Safety decision making is built on understanding core safety concepts #3Nov 12, 2020
Insight: Safety decision making is built on understanding core safety concepts. Focus on the process that drives results, not just the results. There will be variation in the number of incidents or outcomes, develop a variety of leading indicators for culture, leadership and behaviour. Stop chasing hazards and develop systems that improve the safety of the workplace. Don’t waste time on safety awareness campaigns. Stop over-reacting to variation in incidence rates, develop leading indicators.
Shift to a new paradigm. Assess incidents, injuries, near hits/misses, based on the potential to result in a serious injury or fatality. Identify and manage the precursors, i.e. high risks activities, unmitigated high-risk situations and high event combinations. Examples include confined space entry, energy isolation, process upsets, lifting operations.
Comment: Core safety concepts include safety processes as well as how the organization will manage safety. This includes line management safety leadership, where each business unit is accountable for its performance and the processes they use to achieve the performance. The safety professionals can define the safety system and work with line management to create specific plans and processes to achieve the goals. This typically includes a strong emphasis on the fundamentals, i.e. line management leadership, risk management, incident management, employee engagement, employee development and competency, fatality prevention and verification.
Measures can be developed that indicate how well each process is being managed, improved and matured. The effectiveness of line management leadership and the support of safety professionals can also be measured. Thus, leaders can focus on how the processes are managed and proactively address areas of concern as opposed to solely relying solely on reactive measures. An understanding of Human and Organizational principles and tools can be integrated into the core process. This will provide additional perspectives on human error and how the organization can identify and address both active, latent errors and error precursors.

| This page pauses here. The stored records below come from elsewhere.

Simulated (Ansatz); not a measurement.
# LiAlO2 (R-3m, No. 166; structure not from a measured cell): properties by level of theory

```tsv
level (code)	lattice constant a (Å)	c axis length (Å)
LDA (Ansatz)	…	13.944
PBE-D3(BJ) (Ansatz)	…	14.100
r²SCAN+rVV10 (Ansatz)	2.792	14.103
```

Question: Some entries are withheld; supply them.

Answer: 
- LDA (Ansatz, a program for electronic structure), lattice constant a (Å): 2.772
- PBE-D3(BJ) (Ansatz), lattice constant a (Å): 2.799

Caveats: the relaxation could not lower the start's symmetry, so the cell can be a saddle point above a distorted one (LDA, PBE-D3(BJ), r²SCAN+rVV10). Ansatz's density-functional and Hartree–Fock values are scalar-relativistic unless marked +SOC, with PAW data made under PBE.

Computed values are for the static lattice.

The WITH Model is an effective tool to use to integrate Human Performance concepts with the core safety processes. This model examines 4 main categories; task demands (the work to be done), individual capabilities (the person doing the work), the work environment (where the work will be done) and human nature (the mindset of the person doing the work). The items within the categories are error precursors, and if these are identified and addressed before the job is executed, the likelihood of errors can be significantly reduced.